Expat police angry at losing privileges
Expatriate police officers have attacked the decision to end immigration privileges for Britons.
They said the move had created dissatisfaction and uncertainty and were unhappy the Government had not consulted them.
The officers said their long service to Hong Kong should be recognised.
The criticism was voiced as legislators said comments on the changes should be submitted by Thursday.
The Immigration (Amendment) Bill will remove Britons' right to study and work without a visa. It also removes the right to land, which is available to Britons with more than seven years' residency.
The right is replaced with unconditional stay. This would also be available after the same period to other expatriates, but lost if the holder leaves for more than 12 months.

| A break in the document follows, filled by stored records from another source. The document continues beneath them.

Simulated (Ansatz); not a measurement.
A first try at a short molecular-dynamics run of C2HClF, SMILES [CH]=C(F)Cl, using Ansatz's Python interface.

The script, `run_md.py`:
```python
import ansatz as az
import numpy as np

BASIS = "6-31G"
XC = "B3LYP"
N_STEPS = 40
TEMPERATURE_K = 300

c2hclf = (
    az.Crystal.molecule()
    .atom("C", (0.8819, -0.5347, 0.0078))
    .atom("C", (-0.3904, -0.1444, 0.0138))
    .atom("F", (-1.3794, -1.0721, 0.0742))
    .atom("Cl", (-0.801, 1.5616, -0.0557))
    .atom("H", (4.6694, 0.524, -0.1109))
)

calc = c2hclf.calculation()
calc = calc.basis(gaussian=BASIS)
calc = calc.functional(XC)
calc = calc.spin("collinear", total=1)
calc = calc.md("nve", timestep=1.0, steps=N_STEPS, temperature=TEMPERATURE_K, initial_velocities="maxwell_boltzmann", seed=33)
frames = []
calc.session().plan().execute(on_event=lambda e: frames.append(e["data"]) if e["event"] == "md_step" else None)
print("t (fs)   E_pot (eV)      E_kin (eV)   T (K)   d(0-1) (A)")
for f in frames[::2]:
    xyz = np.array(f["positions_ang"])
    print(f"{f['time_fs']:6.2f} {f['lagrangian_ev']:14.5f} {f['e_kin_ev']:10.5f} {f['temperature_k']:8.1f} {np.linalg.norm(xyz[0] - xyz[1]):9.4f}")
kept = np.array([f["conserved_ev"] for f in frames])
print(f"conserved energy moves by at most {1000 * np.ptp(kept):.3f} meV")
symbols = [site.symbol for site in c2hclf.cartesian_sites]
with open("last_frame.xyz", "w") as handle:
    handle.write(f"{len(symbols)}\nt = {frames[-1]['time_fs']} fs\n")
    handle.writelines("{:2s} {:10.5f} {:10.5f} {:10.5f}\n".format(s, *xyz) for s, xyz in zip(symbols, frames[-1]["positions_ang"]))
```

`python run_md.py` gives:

Visas are not required for either category.
Officials aim to introduce the proposal, brought about by the handover, on April 1 - a date the Security Branch said was fixed after consulting the British community.
The Expatriate Inspectors' Association is writing to legislators and superintendents yesterday wrote to police management, voicing their dissatisfaction.
A superintendent said: 'After so many years of services, our contributions should be recognised.
'We don't think unconditional stay is what we deserve.' Chairman of the association Martin Cadman said: 'The proposal has caused a lot of dissatisfaction. We have never been consulted.' Vice-chairman of the association Neil Dunn said: 'Those who have the right to land should be allowed to keep it.' While officials did not rule out the possibility some Britons might be able to obtain right of abode after the handover. But because the subject is still being discussed by the Joint Liaison Group, Mr Cadman said the proposal had created uncertainties.
'The officers have to give up their right to land in exchange for something which they do not know if they would be eligible for,' Mr Cadman said.
He estimated there were about 500 British police officers who had worked for more than seven years with either the right to land or the right of abode. They form the largest group of Britons in a government department.